Yosef Haim Ben-David (centre) is escorted by Israeli policemen in Jerusalem on Monday. PHOTO: AFP

JERUSALEM (AFP) - A Jerusalem court found two Israelis guilty Monday of the burning alive of a Palestinian teen in the run-up to last year's Gaza war, but held off on convicting the alleged ringleader, raising the risk of fresh tensions.

The ruling comes amid two months of Palestinian attacks and the court's decision to delay the main suspect's conviction to evaluate his mental state drew criticism from the victim's family and Islamist movement Hamas.

In Monday's ruling, two Jewish Israelis who were minors when they were charged were convicted by the court of the July 2, 2014 abduction and murder of Mohammed Abu Khdeir, 16.

The third defendant, a 31-year-old Israeli settler viewed as the ringleader, was found to have committed the crime, but the court held off on convicting him after his lawyers submitted a report in recent days arguing his mental state meant he was not responsible for his actions.
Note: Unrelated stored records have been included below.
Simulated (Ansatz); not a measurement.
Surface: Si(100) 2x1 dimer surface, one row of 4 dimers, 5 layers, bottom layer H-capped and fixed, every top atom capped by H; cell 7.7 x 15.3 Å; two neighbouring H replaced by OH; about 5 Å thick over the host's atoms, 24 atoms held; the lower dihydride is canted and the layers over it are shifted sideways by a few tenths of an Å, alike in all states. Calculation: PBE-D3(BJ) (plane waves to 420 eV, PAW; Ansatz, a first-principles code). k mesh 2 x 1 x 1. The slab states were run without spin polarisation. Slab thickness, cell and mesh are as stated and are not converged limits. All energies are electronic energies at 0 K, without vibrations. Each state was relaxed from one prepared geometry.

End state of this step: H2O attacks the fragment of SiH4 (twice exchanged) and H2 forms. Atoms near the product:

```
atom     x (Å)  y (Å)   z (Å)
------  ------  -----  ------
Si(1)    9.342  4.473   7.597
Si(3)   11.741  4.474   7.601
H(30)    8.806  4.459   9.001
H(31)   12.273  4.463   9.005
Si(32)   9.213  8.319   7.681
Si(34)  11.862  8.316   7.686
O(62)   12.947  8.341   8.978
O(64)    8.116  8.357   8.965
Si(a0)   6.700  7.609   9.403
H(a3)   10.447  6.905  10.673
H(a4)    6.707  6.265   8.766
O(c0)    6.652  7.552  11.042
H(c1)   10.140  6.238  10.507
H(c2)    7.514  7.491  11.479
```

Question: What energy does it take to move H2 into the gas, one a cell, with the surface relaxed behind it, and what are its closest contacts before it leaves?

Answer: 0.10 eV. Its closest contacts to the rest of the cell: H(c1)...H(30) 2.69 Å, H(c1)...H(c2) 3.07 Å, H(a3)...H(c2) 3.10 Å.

Abu Khdeir's father denounced the delay in the verdict and called for the trio's houses to be demolished, as Israel does for Palestinian attackers.

"The court behaves one way with Arabs and another way with Jews," Hussein Abu Khdeir told reporters outside the court, calling the last-minute psychiatric report by Yosef Haim Ben-David's lawyers a "trick" and asking why it was not submitted earlier.

Sentencing for the two who were convicted was set for January 13, while a hearing was scheduled for December 20 for Ben-David, from the Adam settlement in the occupied West Bank.

Abu Khdeir was abducted and killed weeks after the kidnap and murder of three Israeli teenagers in the West Bank.

The incidents were part of a spiral of violence that led to a 50-day war in the Gaza Strip between Israel and Palestinian militants.

The war killed more than 2,200 people, making 2014 the bloodiest year of the Israeli-Palestinian conflict, according to the United Nations.

The two convicted are 18 now but were 16 when they were charged in July 2014, with one from Jerusalem and the other from the Israeli town of Beit Shemesh. They have not been identified by the court.

Abu Khdeir was kidnapped from Israeli-annexed east Jerusalem and beaten, with his burned body found hours later in a forest in the western part of the city.

An initial forensic report showed smoke in his lungs, indicating he was alive when set alight. A lawyer for the family said his body had been burnt beyond recognition.

Israeli authorities said the suspects had decided to kill an Arab in revenge and equipped themselves with cable ties, petrol and other materials before randomly choosing Abu Khdeir.

They had allegedly tried to kidnap a child in east Jerusalem the day before, but were thwarted by the youth's mother.

Weeks earlier, the June 2014 abduction of Naftali Frenkel, Gilad Shaer and Eyal Yifrach from a hitchhiking stop near the flashpoint West Bank city of Hebron sparked a vast Israeli search operation in which hundreds of Palestinians were arrested and at least five killed.

Israel immediately blamed the kidnappings on militants from Hamas, the Islamist movement that controls Gaza, rounding up hundreds of suspected members in the West Bank.

The brutal revenge killing of Abu Khdeir was followed by an uptick in rocket fire from Gaza, and the launch on July 8 of a full-scale Israeli military operation against the Palestinian enclave.

Hamas denounced the delay in the verdict for Ben-David, calling it "proof of the occupier's racism and the cover it gives to settlers' crimes."

The head of a coalition of Arab Israeli political parties also criticised the court's decision, saying "when the murderers are Jewish, they benefit from the protection of judicial institutions." "Sometimes it is prohibited to reveal their names and other times they suffer from psychological troubles," Ayman Odeh, a member of the Israeli parliament, said in a statement.

Abu Khdeir's name was initially included on an Israeli memorial to victims of "terror attacks," but it was removed after his family objected, with his father saying he was Palestinian, not Israeli.

A fresh wave of violence erupted in Israel, the West Bank and the Gaza Strip at the start of October, including knife, gun and car-ramming attacks as well as protests by Palestinians.

Violence since Oct 1 has left 101 dead on the Palestinian side, including an Arab Israeli, as well as 17 Israelis, an American and an Eritrean.

Many of the Palestinians killed have been alleged attackers, while others have been shot dead by Israeli security forces during clashes.